Setting Up SunTour Cantilever Brakes

Black finish SunTour XC-Pro cantilevers with single spring adjustment at the rear of the arm

Champagne finish model with dual spring adjustment in front

Having recently set up two different versions of early 1990’s SunTour cantilevers, I thought it would be helpful to share my insights while they are still fresh in my mind.  While each of these cantilever models is called by the same model name, they could not be more different.  The champagne finish model pictured second has its adjusting springs and washers on top of each caliper, whereas the black finish model pictured first has only one caliper with an adjusting nut that sits below the caliper arm, but with two holes in the other caliper arm for additional spring tension adjustment.

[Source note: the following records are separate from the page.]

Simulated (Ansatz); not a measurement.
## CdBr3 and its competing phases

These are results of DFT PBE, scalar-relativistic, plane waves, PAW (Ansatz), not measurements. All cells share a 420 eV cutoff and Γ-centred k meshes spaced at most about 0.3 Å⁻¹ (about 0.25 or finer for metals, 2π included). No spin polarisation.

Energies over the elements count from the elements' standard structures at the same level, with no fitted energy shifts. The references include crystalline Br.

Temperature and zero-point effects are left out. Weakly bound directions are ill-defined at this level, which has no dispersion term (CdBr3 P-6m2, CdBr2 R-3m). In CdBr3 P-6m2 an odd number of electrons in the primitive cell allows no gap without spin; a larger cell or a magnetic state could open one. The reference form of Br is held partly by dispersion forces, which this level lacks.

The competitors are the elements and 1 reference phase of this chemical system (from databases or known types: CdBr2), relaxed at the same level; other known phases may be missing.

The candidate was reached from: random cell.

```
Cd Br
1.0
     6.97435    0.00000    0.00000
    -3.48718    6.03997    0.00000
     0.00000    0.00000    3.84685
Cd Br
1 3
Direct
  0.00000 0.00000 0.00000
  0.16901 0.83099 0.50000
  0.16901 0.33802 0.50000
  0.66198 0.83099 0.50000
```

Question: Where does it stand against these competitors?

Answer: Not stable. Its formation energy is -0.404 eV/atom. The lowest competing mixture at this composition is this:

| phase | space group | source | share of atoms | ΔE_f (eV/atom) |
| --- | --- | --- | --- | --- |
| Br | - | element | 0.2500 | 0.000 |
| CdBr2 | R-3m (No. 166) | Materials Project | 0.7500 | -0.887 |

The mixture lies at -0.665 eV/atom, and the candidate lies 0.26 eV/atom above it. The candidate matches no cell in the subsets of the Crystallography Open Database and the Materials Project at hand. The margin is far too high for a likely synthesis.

The champagne finish model was more difficult to set up, which was counter-intuitive, given that each caliper arm could be dialed in for separate spring tension.  The above photo shows one caliper arm of the dual spring model disassembled.  SunTour provided a special cone wrench with each new XC-Pro Champagne finish brake set model sold (perhaps as a warning).

SunTour cantilever smooth post brake shoes

If you want a completely accurate engineering description of these brake calipers, you’ll find that at BikePro’s archived articles.

However, online guidance as to the particulars of setting up these brake arms is limited to the Sheldon Brown site, with its repellent advertising.  So, I consulted my print materials including my collection vintage mechanic’s manuals.  Oddly, the only really helpful print resource was Park Tools’ manual, which is also available online.

SunTour Model 59030334 Cantilever Instructions

Fortunately, both NOS brakesets I was installing included the manufacturer’s instructions. The dual spring adjustment champagne model, which was part of my Rivendell Appaloosa build, was my first attempt at setting these up.  The instructions include a helpful cutout to measure your straddle cable angle.  These dual spring XC-Pro brakes want a 90 degree angle.  I got pretty close to that, and called it good.  But, most illuminating about SunTour’s instructions for these cantilevers is the sequence of the steps, which doesn’t match my protocol about setting up brakes. SunTour advises positioning the brake shoes first, which in my experience is the very last step in any brake set-up.  After that, SunTour advises how to install the straddle cable (very low) so that the cable angle is correct (90 degrees) and so that the brake pads sit very close to the rim.  Then comes the spring tension adjustment.  Let’s just say that things did not go as planned when I initially set up these brakes on my Rivendell Appaloosa.  But, after some trial and error I finally arrived at the right spring tension adjustment, and the brakes are now performing well.

Spring tension 19mm nut under the brake arm

Only one arm has a spring tension nut.

Meanwhile, I set up a later version of these cantilevers on my Bridgestone MB3.  This XC-Pro model has its spring tension adjustment on only one arm, adjusted with a 19mm wrench from behind the brake arm.

Above are scans of the single adjusting nut model of SunTour’s XC-Pro cantilever instructions. This model uses a spring adjustment nut (19 mm) on one arm, and which sits underneath the brake arm.  These brakes allow for changing the spring tension by moving the spring from a low tension to high tension setting on the other brake arm, as shown in the scans above.  Setting up these single spring adjustment brakes ended up being less time consuming than their dual adjusting nut siblings.  The adjustment nut is only useful for centering the brake shoes, with spring tension controlled on the other arm with the hi-low setting. This model calls for a 96 degree straddle cable angle.  I didn’t quite achieve that with the setup on my 1989 Bridgestone, but they are still working fine with a slightly lesser angle.  I used the NOS SunTour brakepads (aka “bricks”) on the Bridgestone, after filing some material off their surface.  Even though not well regarded as brake pads, they are working nicely, and have not squealed (yet).

Need an IPA?

Older vintage cantilevers do not have spring tension adjustment.  So, if you needed to change the tension to improve brake performance you needed a 3 hole cantilever boss, or you needed to “strong arm” the spring to change its tension.  While that’s where newer cantilevers can offer improved braking performance, setting up these cantilevers correctly is another thing altogether.